ASET and Tohoku Univ
ASET and Tohoku Univ reported on the effects of thinning on DRAM and CMOS device characteristics. Basically the thinner the chip becomes, the more likely it is that mechanical stress will alter the device characteristics and that ionic impurities will contaminate the transistors.
Perhaps most importantly they thinned a 65nm NMOS DRAM to 200 um by mechanical grinding and then further thinned down to 30um by stress free CMP. They then examined the data retention time of the chip vs thickness (see below) . Data retention of the 30um thick device was ½ of that of the 200um device !
Dai Nippon Printing and AIST have examined the fabrication of interposers on 300 mm wafers and attempted to reduce cost.
500um thick interposers with 50um diameter TSV were fabricated on 300 mm wafers, insulted with SiO2 (TEOS based PECVD), filled with ECD Cu and the Cu CMP’ed to remove overburden (50-100um). They note that it was “difficult to form void free TSV due to he high aspect ratio (10:1). Backside RDL was done with PBO dielectric (8um deposited and 50% shrinkage). They conclude that this process flow eliminates the need for wafer support since the 500um thinned wafers can be directly processed without support.
ITRI described their studies on the assembly of 3D stacked chip with 30um pitch microbump interconnects using both non conductive paste (NCP) and anisotropic conductive film (ACF).
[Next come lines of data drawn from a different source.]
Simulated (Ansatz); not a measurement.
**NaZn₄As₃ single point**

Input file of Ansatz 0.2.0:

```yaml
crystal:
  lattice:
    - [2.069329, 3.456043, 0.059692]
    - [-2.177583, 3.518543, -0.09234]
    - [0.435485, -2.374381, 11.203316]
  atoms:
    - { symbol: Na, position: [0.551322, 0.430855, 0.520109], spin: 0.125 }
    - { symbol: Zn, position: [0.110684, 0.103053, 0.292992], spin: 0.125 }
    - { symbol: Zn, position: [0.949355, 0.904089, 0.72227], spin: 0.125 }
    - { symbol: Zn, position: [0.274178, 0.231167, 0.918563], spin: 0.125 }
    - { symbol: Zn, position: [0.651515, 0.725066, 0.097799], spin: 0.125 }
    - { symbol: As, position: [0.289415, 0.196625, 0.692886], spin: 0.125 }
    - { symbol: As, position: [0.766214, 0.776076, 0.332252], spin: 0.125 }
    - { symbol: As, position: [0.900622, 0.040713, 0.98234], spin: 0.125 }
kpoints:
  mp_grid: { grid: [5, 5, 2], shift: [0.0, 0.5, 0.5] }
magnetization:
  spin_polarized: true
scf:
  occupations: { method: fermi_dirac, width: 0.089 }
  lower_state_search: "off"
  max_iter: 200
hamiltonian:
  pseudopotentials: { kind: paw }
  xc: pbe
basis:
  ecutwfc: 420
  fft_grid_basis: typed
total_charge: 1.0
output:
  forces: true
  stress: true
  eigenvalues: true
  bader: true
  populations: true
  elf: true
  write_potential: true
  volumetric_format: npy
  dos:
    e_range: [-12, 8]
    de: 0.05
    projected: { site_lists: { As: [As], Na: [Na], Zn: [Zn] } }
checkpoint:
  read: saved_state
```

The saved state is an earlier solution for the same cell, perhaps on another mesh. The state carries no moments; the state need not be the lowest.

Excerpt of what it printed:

The bump structure for NCP bonding is shown below. Cu/Ni/Sn solder micro bumps are connected to Cu/Ni/AU micro bumps. For ACF Cu/Ni/AU micro bumps are joined to Cu/Ni/Au micro bumps.
The NCP was an epoxy thermoset. Properties of NCP and ACF are shown below.
The NCP assembled chip stack passed 1000 cycles of TCT and 1000 hrs of HTS without any failures. The ACF assembled stacks all failed after 85/85 testing for 100 hrs and showed 7% failure after 500 cycles of TCT.
ITRI also reported on the reliability performance of two capillary underfills with different Tg and CTE used for µbump bonding on a silicon interposer.
The 20 um pitch µbumps were composed of 5um Cu / 3um Ni / 5um Sn2.5Ag (solder cap). Thermo-compression bonding was used to interconnect the µbumps at 280 C for 15 sec and the gaps then filled by one of the two underfills. Their properties are shown in the table below.
Temp cycling data resulted in the Weibull plot shown below. The mean time to failure of underfill A (higher Tg) vs B was 20% higher.
Ishihara Sangyo Kaisha (ISK)
ISK described the development of oxidation resistant Cu nanoparticles (50nm). Cu ink was prepared and printed (13um thick). Thermal treatment [ 200 C for 60 min under N2 + O2 followed by 250 C for 60 min under N2 + H2] This thermal sequence “burns” off the organics and sinters the particles to form a 0.2um copper film with 0.5uΩ cm resistivity.
Osaka Univ reported that Cu to Cu joining can be accomplished using Cu nanoparticle paste (10-20nm particles in glycol protective solvent) They examined the shear strength of the joint vs thermal treatment atmosphere and temperature. The strongest bond (40 MPa) was achieved through 673 K bonding for 300 sec under 15MPa pressure with a N2/O2 atmosphere.
Tohoku Univ and Korea Institute of Industrial Tech
Tohoku Univ and Korea Institute of Industrial Tech studied the interfacial reaction between solder filled TSV and copper pillar bumps. Ti layer (50 – 400nm thick) was used as barrier layer between solder and Cu pillar bump. Thermal aging for 500 hrs at 150 C was conducted and the interface examined. IMC thickness increased with aging time and as thickness of Ti increased the IMC thickness decreased.